Republic of the Philippines
SUPREME COURT
Manila

EN BANC

G.R. No. L-24099           July 20, 1968

CLOTILDE CORREOS, ET AL., plaintiffs-appellees,
vs.
LADISLAO VALENZUELA Y PEREZ and EMILIO DIZON, defendants-appellants.

Isaac S. Puno, Jr. for plaintiffs-appellees.
Victor Rey Santos for defendants-appellants.

DIZON, J.:

Appeal from a decision of the Court of First Instance of Manila in Civil Case No. 51466 sentencing Ladislao Valenzuela to pay the plaintiffs "the sum of P3,166.60 as actual damages, plus P5,000.00 as moral damages and P1,000.00 as attorney's fees and the costs of this suit. In case of his failure to pay the said amounts due to insolvency, the defendant Emilio Dizon shall pay the same".
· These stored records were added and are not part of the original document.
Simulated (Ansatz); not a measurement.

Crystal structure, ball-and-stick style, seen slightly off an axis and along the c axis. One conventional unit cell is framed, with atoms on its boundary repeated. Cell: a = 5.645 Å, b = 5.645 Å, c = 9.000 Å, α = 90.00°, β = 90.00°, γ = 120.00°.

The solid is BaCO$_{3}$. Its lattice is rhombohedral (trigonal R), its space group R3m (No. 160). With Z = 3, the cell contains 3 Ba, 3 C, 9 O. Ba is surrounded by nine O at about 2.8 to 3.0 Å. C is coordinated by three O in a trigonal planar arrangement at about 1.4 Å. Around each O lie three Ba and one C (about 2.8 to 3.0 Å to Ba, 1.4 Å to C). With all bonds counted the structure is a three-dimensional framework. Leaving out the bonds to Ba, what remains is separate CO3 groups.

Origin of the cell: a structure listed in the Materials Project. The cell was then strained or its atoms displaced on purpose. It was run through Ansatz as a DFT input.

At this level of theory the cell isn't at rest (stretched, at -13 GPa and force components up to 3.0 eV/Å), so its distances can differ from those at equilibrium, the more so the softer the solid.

Briefly stated, the facts of the case are as follows:

At around 8:30 in the morning on June 20, 1962, the now deceased Exequiel Correos alighted from a passenger jeepney at Plaza Lawton, Sta. Cruz, Manila. All of a sudden, the passenger jeepney driven by appellant Valenzuela and owned by Emilio Dizon, his co-appellant, came from behind and bumped the rear part of the former, thus pinning Correos between the two vehicles. As a result he sustained body injuries which ultimately caused his death on July 5, 1962, after what the lower court found to be "a prolonged and agonizing illness".

Subsequently, his widow and the children filed the corresponding action for damages. The defendants — now appellants — filed their answer in due time, but failed to appear on the day set for the trial. As a result, the lower court allowed the plaintiffs to present their evidence before the Deputy Clerk of Court appointed as Commissioner for the purpose. On the basis of such evidence the decision appealed from was rendered. Before its rendition, however, or more specifically on November 3, 1962, the defendants filed a motion to set aside the order of October 22 of the same year authorizing the presentation of plaintiffs' evidence before the Deputy Clerk of Court, alleging as grounds therefor that their counsel "was suddenly stricken ill" on the day set for the trial, and that his clients did not appear at said hearing upon his own advice because he did not expect the presentation of the evidence for the plaintiffs to terminate at that hearing. The motion alleged further that the defendants had good, valid and substantial defenses. The motion was not verified nor was it accompanied with affidavits of merit. Consequently, it was denied by the lower court. An urgent motion for reconsideration filed by the defendants on November 27 of the same year was likewise denied for lack of merit.

In the present appeal the appellants contend that the lower court erred: in allowing the presentation of evidence for the plaintiffs before a Commissioner; in not finding that the sickness of defendants' counsel constituted excusable negligence, and finally, in not granting the motion for relief from judgment.

The proceedings before the Commissioner appointed by the lower court for the presentation of plaintiffs' evidence are valid and in accordance with current court practice followed in default and similar cases. It must be observed in this connection that the rule invoked by appellants refer to contentious cases where both parties are available for and ready to go to trial.

With regard to the denial of appellants' motion for relief from judgment, the record clearly shows that their and their counsel's inability or failure to appear on the day of the trial was not excusable at all. As a matter of fact, their own motion for relief avers that appellants' failure to appear was due to the advice of their own attorney. Moreover, their aforesaid motion was filed without any supporting affidavit of merit. We have held consistently in this connection that it is not enough to allege in a motion of that kind that the movant has a good and meritorious defense, because that is a mere conclusion and an expression of his own opinion as to the merit of his case. The rules require such motion to be supported by affidavits not only proving the ground relied upon but likewise the merits of movant's case, which means that it is the latter's duty to submit to the court for consideration, in the form of depositions or sworn statements, his testimony and that of his witnesses, so that the court may be in a position to decide whether the re-opening of the case would be for a useful purpose or would be a mere empty and useless gesture.

WHEREFORE, the decision appealed from being in accordance with law and the evidence, the same is hereby affirmed. With costs. 1äwphï1.ñët

Concepcion, C.J., Reyes, J.B.L., Makalintal, Zaldivar, Sanchez, Castro, Angeles and Fernando, JJ., concur.